Thursday, September 15, 2016

I Still Think Clinton Will Win, But It'll Be Close


How an election can change in just a few weeks. Roughly two weeks ago, Hillary Clinton commanded a roughly six-point lead in the two-way RealClearPolitics polling average, and a four-point lead when Gary Johnson and Jill Stein were included. Her lead in the Electoral College was commanding, and seemingly insurmountable.

Two weeks later, Clinton is still ahead. But she now leads by just two and a half points in the two-way race, and by a similar margin in the four-way race—still the candidate to beat, but in a race far closer than many could have imagined in the aftermath of her triumphant acceptance of the Democratic nomination a month ago.
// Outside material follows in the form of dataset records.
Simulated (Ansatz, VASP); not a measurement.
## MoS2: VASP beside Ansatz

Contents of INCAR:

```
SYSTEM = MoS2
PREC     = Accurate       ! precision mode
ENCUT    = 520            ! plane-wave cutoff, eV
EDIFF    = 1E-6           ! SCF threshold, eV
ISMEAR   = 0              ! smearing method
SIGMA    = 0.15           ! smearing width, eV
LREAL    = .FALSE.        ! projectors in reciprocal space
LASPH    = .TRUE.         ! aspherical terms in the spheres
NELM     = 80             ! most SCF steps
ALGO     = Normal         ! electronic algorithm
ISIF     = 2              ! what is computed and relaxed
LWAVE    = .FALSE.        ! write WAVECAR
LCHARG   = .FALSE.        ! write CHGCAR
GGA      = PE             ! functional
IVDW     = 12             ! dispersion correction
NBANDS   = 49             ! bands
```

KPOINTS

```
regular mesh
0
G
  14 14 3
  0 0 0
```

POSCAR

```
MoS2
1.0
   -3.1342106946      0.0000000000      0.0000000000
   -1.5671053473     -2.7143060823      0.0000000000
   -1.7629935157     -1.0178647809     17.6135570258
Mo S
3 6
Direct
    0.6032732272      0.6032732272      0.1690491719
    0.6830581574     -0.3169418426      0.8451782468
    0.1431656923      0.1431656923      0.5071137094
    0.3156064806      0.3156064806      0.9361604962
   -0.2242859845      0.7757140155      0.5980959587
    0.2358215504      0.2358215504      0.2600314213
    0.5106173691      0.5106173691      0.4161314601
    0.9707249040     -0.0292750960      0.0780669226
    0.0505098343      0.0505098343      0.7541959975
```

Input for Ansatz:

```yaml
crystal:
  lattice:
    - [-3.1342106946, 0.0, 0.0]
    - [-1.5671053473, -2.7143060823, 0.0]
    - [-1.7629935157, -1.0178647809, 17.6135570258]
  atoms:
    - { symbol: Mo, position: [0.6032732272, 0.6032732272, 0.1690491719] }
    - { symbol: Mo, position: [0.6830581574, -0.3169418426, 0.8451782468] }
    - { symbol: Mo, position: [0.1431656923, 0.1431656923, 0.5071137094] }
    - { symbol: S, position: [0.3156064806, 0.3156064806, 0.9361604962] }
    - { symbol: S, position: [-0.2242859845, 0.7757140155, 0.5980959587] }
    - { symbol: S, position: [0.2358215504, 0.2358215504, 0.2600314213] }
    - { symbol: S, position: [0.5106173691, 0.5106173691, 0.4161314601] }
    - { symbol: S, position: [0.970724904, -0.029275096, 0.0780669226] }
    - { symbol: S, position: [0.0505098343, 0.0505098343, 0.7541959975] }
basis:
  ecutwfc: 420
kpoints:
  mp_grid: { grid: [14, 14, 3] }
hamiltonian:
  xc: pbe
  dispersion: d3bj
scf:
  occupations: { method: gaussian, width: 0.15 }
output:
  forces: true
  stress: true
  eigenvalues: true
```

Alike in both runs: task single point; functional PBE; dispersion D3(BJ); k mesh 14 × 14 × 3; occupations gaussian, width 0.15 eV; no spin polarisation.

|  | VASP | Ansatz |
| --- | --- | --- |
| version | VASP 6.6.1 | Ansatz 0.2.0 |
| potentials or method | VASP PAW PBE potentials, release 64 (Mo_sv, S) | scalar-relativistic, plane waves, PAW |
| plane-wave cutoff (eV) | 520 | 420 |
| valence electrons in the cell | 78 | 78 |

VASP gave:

State polling results tell a similar story, with statistical ties in Florida and Ohio, and a somewhat narrowing race in Pennsylvania and possibly Virginia. New polls out last week from reliably Democratic Northeastern states like New Jersey and Rhode Island show a much closer gap than expected, though Clinton still holds a strong single-digit lead there.

Despite all this, Clinton is still ahead in both national polls and the Electoral College, and state-level polling still shows struggles for Trump in Arizona and Georgia especially, as well as North Carolina. If Clinton were to win all three of those states it would offset any potential lose of Pennsylvania, Florida, or Ohio. And, while Clinton continues to lose ground due to the twin scandals of her personal email server and evidence of cronyism at the Clinton Foundation—as well as her blanket smears of Trump supporters—Trump continues to hurt himself by attacking Republicans like Jeff Flake and consistently praising Vladimir Putin.

I’ll admit, my suggestion from July that Clinton pursue a “Fifty-State Strategy” now seems premature. I somehow underestimated the hyper-partisanship of today, which ensures that even a candidate as fundamentally flawed as Donald Trump has the ability to keep the race reasonably close. Of course, Clinton’s own historic unpopularity, combined with the reluctance of the electorate to give the same party control of the White House for twelve straight years, also helps Trump immeasurably. (It’d be fascinating to see by how much Ted Cruz or Marco Rubio would be ahead right now, had one of them won the nomination instead.)

I still think that, in the end, Trump will lose a race that literally any of the sixteen other Republican candidates in the primary could have won. Trump’s own unpopularity, combined with Clinton’s innate appeal to many voters as the first woman president, will eventually put her over the top. But either way, it should be close.